More people should be worried about the future of Iman's son. It wasn't just fraud and violence that marred Haiti's first election since the Jan. 12 earthquake. The relative Election Day peace in Hinche revealed a bigger source of disenfranchisement -- the lack of proper education.

"There is a problem with this election and it's that the people can't read," said Leres Jean-Baptiste, a candidate who ran for one of 99 deputy positions in the Haitian Parliament. "The names that are written and glued to the wall, they have problems seeing it on the paper and reading it."

Jean-Baptiste's education is his pride. Standing in a three-piece suit at a polling station in a primary school, he explained he was fluent in four languages and credited his degree in international relations to his success in business and politics.

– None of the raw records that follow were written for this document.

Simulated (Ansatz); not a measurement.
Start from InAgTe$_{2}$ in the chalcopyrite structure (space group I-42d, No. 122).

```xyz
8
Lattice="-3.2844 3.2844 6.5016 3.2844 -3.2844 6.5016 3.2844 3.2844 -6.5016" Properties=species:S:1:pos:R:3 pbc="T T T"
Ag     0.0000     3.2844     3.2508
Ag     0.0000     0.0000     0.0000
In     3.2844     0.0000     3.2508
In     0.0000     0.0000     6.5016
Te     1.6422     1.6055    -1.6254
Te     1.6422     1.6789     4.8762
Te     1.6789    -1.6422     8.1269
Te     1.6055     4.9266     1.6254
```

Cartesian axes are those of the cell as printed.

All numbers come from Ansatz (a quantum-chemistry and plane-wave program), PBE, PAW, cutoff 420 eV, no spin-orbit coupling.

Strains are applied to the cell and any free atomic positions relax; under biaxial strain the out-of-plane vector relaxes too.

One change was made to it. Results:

Although he openly broke election rules by campaigning in a voting center, he had a point.

Haiti has no universal public education. Schools are mostly privately owned, for-profit and expensive. Parents pay on average $12 per month, a significant expense when 70 percent of the population lives on less than $2 a day.

That's produced a national literacy rate of only 53 percent.

Illiteracy is not always visible. In Hinche, it turned an empowering civil right into a demoralizing struggle.

At one voting station on the grounds of the Ministry of Education, an observer explained to an older man, "J -- Your names begins with J." As he directed the man to his alphabetical spot on the list, a young man searched for a woman's name because she couldn't decipher the letters.

Most voting stations were set up in dilapidated primary schools. Candles lit windowless rooms and math problems were visible on chalkboards through a haze of dirt kicked-up from the floor.

They were a reminder that this is how children learn every day. They showed that even when the international community spends $25 million on an election, democracy is impossible when a dysfunctional education system prevents people from demanding accountability.

As of mid-November, Canada had only given $150 million of the $500 million promised towards Haiti's reconstruction. When we make good on the rest, schools need to be a major focus of reconstruction in order to empower the populace. It's empowerment that Antony felt when he went to vote. The 27-year-old agriculture student poured over platforms and made a decision. But, a half-hour before polls closed, he had visited multiple polling stations and still couldn't find his name on any list.

While frustrated at the system, the young man explained voting is just part of his civic duty. Whoever wins, he will keep them accountable through knowledge of their platforms and promises.

"I'm a student and my hope is that I can continue my education along with others," he says. "That's why I go out and vote, so I won't have another person talk for my country."